I don’t know what they’re doing. I just know what they’re up to.
Yesterday when our personal crows (Dickens, DooDah, Auxiliary Dickens, and Ancillary DooDah) came by for their daily peanuts, which we are insisting they ask for in some manner, because we’re self-centered attention junkies, Dave had himself a notion. It was much like the notion of feeding vegetables to your dog under the table. He had a stale quarter of a sandwich left that he didn’t want, and he thought maybe DooDah would.
DooDah did. DooDah scooped up the entire sandwich, about the size of drink coaster, and flew off with it. It isn’t a great idea. Bread mustard salami cheese peperoncinis mayonnaise. Nothing in that sandwich is good for birds, but it isn’t all that good for humans either, and in any case we don’t make a habit of it.
I watched her set the sandwich down and poke at it and maybe retrieve some particular element and then she picked it up and stuffed it into the soft soil near a patch of arugula. Then she found some dead leaves and carefully placed them on top. Well! Corvids cache nuts, seeds, and salami sandwiches! Awesome.
Today I looked up in time to see DooDah flying in with a familiar-looking sandwich about the size of a drink coaster in her beak. She went straight to the bird bath and put it in. Then she carefully peeled apart the layers and set them side by side to soak. All righty then. Softening it up.
And then—then—she put it back together in the original order, with all the corners lined up. The cheese was missing. I think she’d pulled that out first thing. She picked up the perfectly recombobulated sandwich and took it over to the soft soil and poked it in. Put a few leaves on top.
And then Ancillary Dickens came by and moped around, kicking at some leaves. “There’s nothing to eat,” he complained. He took a few aimless walks around the patio and got closer to DooDah. “There’s nothing to eat,” he said, again.

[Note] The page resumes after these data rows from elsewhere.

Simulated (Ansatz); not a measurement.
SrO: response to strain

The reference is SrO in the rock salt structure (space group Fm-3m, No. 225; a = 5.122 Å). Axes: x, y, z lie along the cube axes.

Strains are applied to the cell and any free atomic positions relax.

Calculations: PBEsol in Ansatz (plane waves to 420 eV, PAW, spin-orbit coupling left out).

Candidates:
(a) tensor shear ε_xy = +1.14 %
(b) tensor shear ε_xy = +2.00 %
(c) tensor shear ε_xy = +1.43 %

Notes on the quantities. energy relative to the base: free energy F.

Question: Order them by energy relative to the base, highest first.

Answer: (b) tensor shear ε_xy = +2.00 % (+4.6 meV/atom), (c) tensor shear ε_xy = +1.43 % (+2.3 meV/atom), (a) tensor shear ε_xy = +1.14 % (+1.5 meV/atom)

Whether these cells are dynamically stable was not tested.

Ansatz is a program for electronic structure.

DooDah shook herself and straightened a belly feather. “Did you check the pantry?”
“There’s nothing in there.”
“Oh, now. Look harder.”
“There’s no cheese,” he said. Kicking.
“For heaven’s sake. There are rooks in the United Kingdom that would be thrilled to have the stuff you turn your rictal bristles up at. I don’t know why I even bother.”
“Eww, you said rictal!”
“You are such a child.”
“Chuckie’s mom gives him Mexican.”
“Maybe you should go live in Chuckie’s mom’s tree. There’s Mexican a half block away. You could get up off your dead cloaca and hit the dumpster if you don’t like what we have.”
He kicked at some more leaves. “I’m not all that hungry.”
DooDah walked over and poked him hard in the head, just for drill. “Did you poop today?”
“Thirty times.”
“Well go poop again. We’re not having anyone backed up just before nesting season.”
Kick. Kick.
“There’s nothing to do.”
“Excellent. Because the hawk-harassment posse is looking for recruits. Plus I could use some help gathering twigs for the new nest.”
“The new nest? That’s not for another month.”
“And we need someone on peanut dispenser surveillance. That back door over there. When it opens, peanuts come out. I can’t be on it all the time, because unlike some people, I have things to do.”
“I’ve got things! The guys and I are thinking of going downtown to roost early.”
“Are you. ‘Roost,’ is it.”
Kick. Kick. “Is there any more salami?”
Oh, you are so fortunate to have been accepted into a murder! A multitude of crows flies over our house every morning just after sunrise, on their way from their roosting area (which looks to be somewhere by the Delaware river.) Occasionally, a group of them will land in our trees and quark at each other, but they never come down to eat the cracked corn that I put out on the driveway for the doves and squirrels. (I never thought of making them sandwiches, but if I did, the squirrels would snap them up first.) Whereas when they “caw”, it seems like a warning sound, their “quarks” sound gentler and like they are conveying information to each other: “Potlatch in the field by Marini’s Produce. Pass it on.” I have seen large groups of them gather in fields in the spring, and it amuses me to think that they are having a potlatch so that the youngsters can get together with everyone and maybe find a mate.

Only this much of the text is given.